SMI Report Recommends Dedicated Capital Fund and Other Measures to Accelerate Deployment of Carbon Capture and Storage Projects

The Sustainable Markets Initiative (SMI) today published a new report by its Financial Services Task Force (FSTF) which explores key investment barriers facing carbon capture and storage and how these can be overcome.

The report, "Unlocking Private Capital for Carbon Capture and Storage", sets out a practical roadmap for the finance sector to play a role in accelerating the mobilization of private finance for global CCS deployment.

View the full report here

Produced under the SMI FSTF "CCS Lighthouse Project”*, the report finds that CCS represents a multi-billion-dollar investment opportunity. However, despite this opportunity, there is a structural financing gap. As a result, independent capture-side developers often lack access to late-stage development capital and long-term revenue certainty to reach final investment decision (FID). Many early CCS projects have depended heavily on government support, rather than operating on a merchant basis — a model that is not scalable.

To close the financing gap and scale private capital mobilization, the report recommends an integrated, three-part strategy for SMI FSTF member banks and the wider finance sector.

  1. Unlock stalled projects by establishing a pre-FID development capital fund

    The financial services sector could explore committing to a multimillion-dollar catalytic development fund to support capture projects approaching FID. Targeting high-impact markets such as the Nordics and the US, the fund could provide flexible instruments, including equity, debt, and guarantees, to de-risk late-stage project costs and crowd in institutional capital. The report identifies over 130 near-term projects globally that could benefit from this funding .

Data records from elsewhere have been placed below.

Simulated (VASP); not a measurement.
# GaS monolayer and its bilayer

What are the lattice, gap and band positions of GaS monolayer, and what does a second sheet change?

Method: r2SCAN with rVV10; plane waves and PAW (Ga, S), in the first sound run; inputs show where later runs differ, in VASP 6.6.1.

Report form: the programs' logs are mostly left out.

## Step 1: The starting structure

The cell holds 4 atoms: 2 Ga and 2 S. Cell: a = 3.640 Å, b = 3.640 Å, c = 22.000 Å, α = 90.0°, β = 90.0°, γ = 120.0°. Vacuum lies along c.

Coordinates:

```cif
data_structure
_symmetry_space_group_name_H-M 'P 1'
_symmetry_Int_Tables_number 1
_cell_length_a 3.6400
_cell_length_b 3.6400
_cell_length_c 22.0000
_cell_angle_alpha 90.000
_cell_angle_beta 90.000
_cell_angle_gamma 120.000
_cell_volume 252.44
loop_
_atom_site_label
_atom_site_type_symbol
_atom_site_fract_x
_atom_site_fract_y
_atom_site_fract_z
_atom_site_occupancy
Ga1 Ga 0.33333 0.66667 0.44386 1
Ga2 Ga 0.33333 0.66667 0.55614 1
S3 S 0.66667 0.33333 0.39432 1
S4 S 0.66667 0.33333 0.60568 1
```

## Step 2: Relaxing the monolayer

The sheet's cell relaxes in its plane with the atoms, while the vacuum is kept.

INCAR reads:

  2. Create bankable revenue streams by aggregating demand and structuring offtake solutions
    The financial services sector can bring together coalitions of buyers for CO₂ removal credits and low-carbon products and services (e.g. through environmental attribute certificates), pooling demand and offering credit enhancement tools to secure long-term offtake. By converting voluntary pledges into investment-grade contracts, these coalitions will provide the revenue certainty needed to attract bank and investor finance.

  3. Accelerate learning cycles and investor confidence via a global CCS financing lessons forum

    The report calls for a global CCS financing lessons forum, organized by a credible third party, to share best practices on structuring, risk allocation, and policy alignment. The forum could host case studies and peer-to-peer learning to accelerate market maturity, reduce the cost of capital, and shorten the time to FID.

To get to net zero by 2050, the International Energy Agency (IEA) estimates CCS could deliver up to 8% global emissions reduction from 2022-2050, around ~ 6 GtCO2/yr by 2050, or equivalent to taking every car and van on earth off the road, more than one and a half times over.

These three integrated recommendations will play an important role in supporting the sector. Encouragingly, the study reveals market fundamentals are improving, policy is spreading, carbon prices are expected to rise, and green premiums and decarbonization credit markets are beginning to emerge.

The project pipeline is expanding rapidly, with operational facilities up 54% year-on-year and 117 projects targeting final investment decision (FID) before 2027 The UK, Nordics, and US Gulf Coast are leading the way, shifting towards more market-based frameworks, and developing regulatory and offtake models that can attract private investment.

C.S. Venkatakrishnan, Barclays Group Chief Executive and Chair of the Sustainable Markets Initiative’s Financial Service Task Force said, "The technical capability of carbon capture and storage is proven and, in key markets around the world, commercial and policy frameworks are in place to connect supply and demand. The foremost remaining challenge, therefore, for accelerated deployment of CCS at scale, is enabling an influx of private capital into the sector. This report proposes practical actions to unlock that investment."

Jennifer Jordan-Saifi, CEO of the Sustainable Markets Initiative said, "Carbon capture and storage can be a key enabler of the sustainable transition, but it requires confidence, collaboration and capital to move from ambition to action. By aligning capital, policy, and industrial capability we have the opportunity to progress CCS from a promising technology into a core pillar of transition, which can help deliver lasting, system-wide change."

David Hatcher - Managing Partner of Baringa said, "Carbon capture and storage is essential, not an option. It is key to unlocking whole-economy decarbonisation and kickstarting a huge investment opportunity in a rapidly growing asset class. This report provides a clear, actionable pathway for the finance sector to help scale CCS deployment globally. At Baringa, we’re proud to support this work and work towards helping unlock the capital, confidence, and collaboration needed to accelerate the transition to net-zero."